11-17-2024, 03:05 AM
This is interesting. You've got a good idea that needs a little expanding but has potential.
I've left a few thoughts below.
I get that it's about mass killing of bison. Perhaps everyone will get it, but it does require some knowledge of American history to a certain degree... maybe a different title could provide a clue.
all just thoughts
thanks for the read
I've left a few thoughts below.
(11-16-2024, 01:59 PM)Gerryswo Wrote: (This is my first post in a number of years. Please tell if I'm not doing it right).I like the poem. I like the idea. I am left wondering who 'she' was/is and perhaps this could be expanded upon as an angle??
She was so old
she could call back the days
when rumbling trains would cross the land,
when she would sit in her seat - don't think you need 'sit in her seat'
and see the brown the black beasts - do you mean 'brown and black' or either or?

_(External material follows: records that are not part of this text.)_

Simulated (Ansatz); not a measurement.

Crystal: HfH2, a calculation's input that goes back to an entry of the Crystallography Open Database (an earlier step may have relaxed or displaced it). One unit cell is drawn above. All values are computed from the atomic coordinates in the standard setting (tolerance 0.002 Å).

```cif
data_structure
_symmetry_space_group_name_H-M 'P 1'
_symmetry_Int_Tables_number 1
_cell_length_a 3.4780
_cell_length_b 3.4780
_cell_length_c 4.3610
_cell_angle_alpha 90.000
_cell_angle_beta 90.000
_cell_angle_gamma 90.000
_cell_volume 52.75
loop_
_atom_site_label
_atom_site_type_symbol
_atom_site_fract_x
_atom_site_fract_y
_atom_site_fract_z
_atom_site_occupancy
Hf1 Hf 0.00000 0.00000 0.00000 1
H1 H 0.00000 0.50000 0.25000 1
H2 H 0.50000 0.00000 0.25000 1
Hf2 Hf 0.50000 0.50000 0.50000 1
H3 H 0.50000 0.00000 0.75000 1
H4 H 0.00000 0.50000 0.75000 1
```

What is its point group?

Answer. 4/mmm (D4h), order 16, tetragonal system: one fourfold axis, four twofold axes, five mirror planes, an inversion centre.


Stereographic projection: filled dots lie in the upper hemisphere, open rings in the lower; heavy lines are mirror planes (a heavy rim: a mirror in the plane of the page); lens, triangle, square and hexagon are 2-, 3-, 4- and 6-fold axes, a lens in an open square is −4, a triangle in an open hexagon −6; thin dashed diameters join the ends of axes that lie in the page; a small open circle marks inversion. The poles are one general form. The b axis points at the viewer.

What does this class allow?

run like waves of sound. - this simile doesn't work for me. I get the 'moving like waves' idea to express immense numbers
She saw them fall too,
silent lead from invisible rifles - not sure what 'silent lead' is? gunshots aren't silent. Would 'unseen rifles' work better perhaps 'invisible' seems intangible
thumping into heaving hides,
final snorts of life rippling the golden grass. - two good lines as regards imagery -
Then there were no more.
The plains died,
the beasts dried to white.
She kept her coat though.
It kept her warm when the fires waned. - these last two lines seem awkward. it's a good end, just needs slightly rewording - repetition of 'kept'
I get that it's about mass killing of bison. Perhaps everyone will get it, but it does require some knowledge of American history to a certain degree... maybe a different title could provide a clue.